A hard Brexit would send the quality of British citizenship into a “free fall”, comparable to the effects of warfare on Syrian and Libyan nationalities, a new report shows.
Results of the second Henley & Partners – Kochenov Quality of Nationality Index (QNI) have shown that the global standing of UK citizenship would suffer significantly if free movement was scrapped, robbing Brits of the right to work and settle in countries across the European Union.

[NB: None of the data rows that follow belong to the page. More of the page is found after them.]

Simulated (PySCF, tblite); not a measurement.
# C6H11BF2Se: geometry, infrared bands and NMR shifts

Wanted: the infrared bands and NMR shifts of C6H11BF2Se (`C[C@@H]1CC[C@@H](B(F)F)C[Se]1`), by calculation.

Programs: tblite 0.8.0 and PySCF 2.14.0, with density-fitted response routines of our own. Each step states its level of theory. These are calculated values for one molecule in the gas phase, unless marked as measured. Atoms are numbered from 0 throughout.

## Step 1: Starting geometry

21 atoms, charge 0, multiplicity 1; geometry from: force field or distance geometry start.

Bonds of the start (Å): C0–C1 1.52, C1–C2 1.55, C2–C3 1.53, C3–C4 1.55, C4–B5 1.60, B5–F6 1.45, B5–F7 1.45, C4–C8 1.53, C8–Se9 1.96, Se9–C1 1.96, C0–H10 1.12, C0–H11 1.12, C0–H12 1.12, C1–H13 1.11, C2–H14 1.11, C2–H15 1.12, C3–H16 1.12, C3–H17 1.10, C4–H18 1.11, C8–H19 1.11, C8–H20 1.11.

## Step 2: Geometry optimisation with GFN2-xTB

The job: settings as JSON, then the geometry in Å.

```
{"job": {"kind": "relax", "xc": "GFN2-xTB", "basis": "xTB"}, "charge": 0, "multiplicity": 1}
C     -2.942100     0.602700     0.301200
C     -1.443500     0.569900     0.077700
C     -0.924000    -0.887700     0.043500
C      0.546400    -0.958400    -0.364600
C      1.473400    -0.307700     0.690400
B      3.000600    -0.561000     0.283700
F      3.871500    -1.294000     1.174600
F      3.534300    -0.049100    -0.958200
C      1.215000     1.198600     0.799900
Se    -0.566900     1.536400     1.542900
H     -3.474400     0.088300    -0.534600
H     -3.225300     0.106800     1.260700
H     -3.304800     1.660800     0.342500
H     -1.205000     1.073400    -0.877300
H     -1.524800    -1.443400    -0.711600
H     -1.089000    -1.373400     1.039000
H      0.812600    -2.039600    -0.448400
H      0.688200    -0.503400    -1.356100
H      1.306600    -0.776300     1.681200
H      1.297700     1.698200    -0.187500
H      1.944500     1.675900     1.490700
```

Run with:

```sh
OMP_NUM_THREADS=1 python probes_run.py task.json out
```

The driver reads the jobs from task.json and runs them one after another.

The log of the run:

Britain currently falls outside of the top 10 ranking, but a hard Brexit would leave the UK in a far less enviable position, “overwhelmingly impairing the quality of its nationality”, it said.
The report explained:
“Even if you presume no economic loss to the UK as a result of leaving the EU and focus only on the external rather than internal components of nationality quality, the UK will be in a free fall in terms of its quality, losing its value very sharply and by far exceeding the losses experienced by the countries in the midst of bitter political and armed conflicts, as well as divided societies whose nationalities are at the forefront of failing to perform, such as the Syrian and Libyan nationalities.”
The index ranks the value of every nationality worldwide, based on measures including quality of life, mobility, limitations and global opportunities “inherent” in their passports. It then divides nationalities into five tiers, from “extremely high quality” through to “low quality” status.
The UK currently ranks 11th out of the 28 countries in the “extremely high quality quality” category, requiring a score of 75% or above, out of 100%. It already falls behind the likes of Germany, France, Denmark and Iceland as the most valued global nationalities.
Germany came out on top with a score of 82.7% out of a possible 100%, while Afghanistan ranked lowest with a score of 14.6%. Commenting on the risks to the UK, Dimitry Kochenov, a constitutional law professor and creator of the QNI index, said: “The moral is simple: EU citizenship is an extremely valuable resource and getting rid of it – crippling citizens’ horizon of opportunities – should not be taken lightly.”